The second largest brewery in Africa owned by International Breweries Plc began formal operations Tuesday when it was commissioned in Sagamu town, Ogun State in southwestern Nigeria.
The N90 billion ($250 million) state-of-the-art brewery, arguably the biggest in West Africa, is significantly geared towards further improving the country’s agricultural sector and opening up channels for enhanced employment generation.
According to Annabelle Degroot, the brewer’s managing director, the coming on stream of this brewery will create 600 direct jobs and well over 2,000 indirect jobs along its value chain.
“While direct employment is very important to us, the impact of the multiplier effect that our breweries and business has on the economy cannot be overemphasised. Yearly, we buy over 30,000 tonnes of sorghum and maize and other raw materials locally. This will be significantly increased with the coming on stream of this new brewery,” said Degroot.
Explaining that it is the intention of International Breweries to try and source as many of its raw materials as possible locally, Degroot said that “Our commitment of N90 billion ($250million) to build this world-class brewery demonstrates our confidence in the future prospects for Nigeria and our determination to invest and to be a partner in the economy for the long term.
“We have also positively impacted the growth of several other industries that interact with us along our value chain. These manufacturers of cans, crown corks, bottles and labels as an example have benefited from our steady and increasing patronage, enabling them to generate further employment. We are happy that many of them are here with us today and thank them for their valuable support,” he said.
The brewery, which is built to sustain the environment, boasts of 2000 square metres of solar panels for power generation.
Degroot noted that “We produce biogas from our bi-products to help power our boilers. We are also set up to use liquid gas to power our boilers pending the completion of the pipeline. Liquid gas is both cleaner and more efficient. Our combined heat and power system will make us the most energy efficient brewery in the AB InBev Africa group.”

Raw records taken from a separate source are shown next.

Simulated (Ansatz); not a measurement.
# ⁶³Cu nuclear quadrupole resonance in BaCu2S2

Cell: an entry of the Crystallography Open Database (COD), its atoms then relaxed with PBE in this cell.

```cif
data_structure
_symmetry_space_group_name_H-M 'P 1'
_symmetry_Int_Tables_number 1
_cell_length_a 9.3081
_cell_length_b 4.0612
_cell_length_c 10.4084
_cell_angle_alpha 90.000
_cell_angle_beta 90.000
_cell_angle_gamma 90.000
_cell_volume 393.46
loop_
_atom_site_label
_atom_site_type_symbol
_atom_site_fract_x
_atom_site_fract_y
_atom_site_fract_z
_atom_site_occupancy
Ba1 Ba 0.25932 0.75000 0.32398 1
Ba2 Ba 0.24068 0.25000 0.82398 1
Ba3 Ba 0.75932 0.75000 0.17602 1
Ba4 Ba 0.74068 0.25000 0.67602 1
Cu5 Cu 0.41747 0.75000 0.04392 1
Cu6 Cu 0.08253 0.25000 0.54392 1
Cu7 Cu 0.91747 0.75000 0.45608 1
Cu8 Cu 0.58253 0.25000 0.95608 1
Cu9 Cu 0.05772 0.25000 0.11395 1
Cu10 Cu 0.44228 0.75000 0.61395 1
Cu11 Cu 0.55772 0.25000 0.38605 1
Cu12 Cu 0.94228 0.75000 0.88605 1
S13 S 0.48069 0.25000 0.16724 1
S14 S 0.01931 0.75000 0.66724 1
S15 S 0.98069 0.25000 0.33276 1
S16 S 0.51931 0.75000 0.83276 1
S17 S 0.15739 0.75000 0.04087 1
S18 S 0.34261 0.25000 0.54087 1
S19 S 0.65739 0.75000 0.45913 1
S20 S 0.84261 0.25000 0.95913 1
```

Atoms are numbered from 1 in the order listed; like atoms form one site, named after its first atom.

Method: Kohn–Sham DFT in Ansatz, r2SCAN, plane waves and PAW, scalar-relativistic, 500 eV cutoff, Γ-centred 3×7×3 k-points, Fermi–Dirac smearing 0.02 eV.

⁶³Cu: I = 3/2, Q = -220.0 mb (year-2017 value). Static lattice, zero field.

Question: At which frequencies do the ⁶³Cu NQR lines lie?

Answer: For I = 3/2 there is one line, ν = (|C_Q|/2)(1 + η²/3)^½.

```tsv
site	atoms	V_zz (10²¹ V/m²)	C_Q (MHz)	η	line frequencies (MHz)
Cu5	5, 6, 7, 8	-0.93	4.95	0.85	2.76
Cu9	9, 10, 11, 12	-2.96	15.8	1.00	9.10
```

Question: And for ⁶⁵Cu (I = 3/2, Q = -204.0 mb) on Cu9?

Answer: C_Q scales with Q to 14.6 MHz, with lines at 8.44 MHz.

Michael Daramola, the corporate affairs director, said the establishment of the plant in Nigeria shows how a strong partnership between government, business and communities can create a win-win scenario, evident in the delivery of a world-class brewery right here on Nigerian soil.
The brewery, which is the company’s fourth in Nigeria after those in Ilesa, Onitsha, and Port Harcourt, demonstrates Nigeria’s capacity to attract foreign direct investment, with the attendant impact on socio-economic growth and development, said Daramola.
He added that the fourth brewery would allow the company to increase the supply of its brands to its customers and consumers in more areas in Nigeria and that all four breweries would continue to play an important part in the company’s growth.
On his part, Igwe Achebe the chairman of International Breweries Plc praised shareholders who have kept hope alive even when the dividends were long in coming and for standing by the company through the challenging times.
“As a company, we are committed to developing a sustainable future for generations to come and for this we are very grateful for the support of our distributors, suppliers, customers and consumers to keep this commitment, many of whom are here today. This occasion is evident of the fact that we have invested for the long-term future of all our stakeholders,” he said.
Describing how the manufacturing sector of Nigeria’s economy is a key enabler of the creation and promotion of the brewers’ value chains and for employment, Achebe said the company relies on policies and the support of government and state to support and bring about evident transformation in the manufacturing sector.
Achebe also encouraged the government to simplify taxation and licensing requirements, particularly at the state and local government levels to enable manufacturing concerns to thrive.